Climate policy EARTHQUAKE: The EU’s paradigm shift on cows: ‘Europe’s plan to support livestock farmers recasts a climate problem as a strategic asset’
Agriculture Commissioner Christophe Hansen said the sector is”still a success story,” supporting 7 million jobs and generating €400 billion a year (not to mention €37 billion more in exports than imports). But it’s one now “at risk.” Livestock numbers are going down, Hansen said. Empty farmland, “especially at the eastern border, is a security liability.”
The cull that never was
Half a decade ago, Europe was debating whether to shrink its herds on purpose, in the name of nature and climate.
In the Netherlands, court rulings on nitrogen pollution pushed the government toward buying out farms. Early plans floated a cut of up to a third. In Ireland, a leaked government paper considered culling 200,000 cows to meet climate targets.
For farmers, nitrogen rules, methane targets and pesticide cuts blurred into a single attack. The cow had become a symbol of everything that was wrong with European farming, and many farmers saw it as a direct assault on their way of life. Then came the tractors.
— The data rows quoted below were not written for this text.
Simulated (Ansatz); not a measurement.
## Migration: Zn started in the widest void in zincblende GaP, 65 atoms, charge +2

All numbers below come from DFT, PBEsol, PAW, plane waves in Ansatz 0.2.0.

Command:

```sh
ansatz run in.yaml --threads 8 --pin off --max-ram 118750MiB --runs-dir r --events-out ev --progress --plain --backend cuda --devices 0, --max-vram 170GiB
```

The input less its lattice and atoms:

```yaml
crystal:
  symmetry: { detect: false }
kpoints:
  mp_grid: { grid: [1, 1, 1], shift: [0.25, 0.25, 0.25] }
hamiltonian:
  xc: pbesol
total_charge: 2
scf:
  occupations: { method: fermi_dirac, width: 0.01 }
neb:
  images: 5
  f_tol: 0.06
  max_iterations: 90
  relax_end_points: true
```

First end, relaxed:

The protests that clogged European capitals in 2024 and 2025 broke the political will behind the Green Deal, the EU’s flagship climate agenda. The Commission shelved much of its farm work and promised to steer policy from conditions toward incentives.
On Tuesday, the Commission applied that promise to the most contested corner of European farming. The strategy does not ask whether Europe has too many animals. It treats having too few as the threat.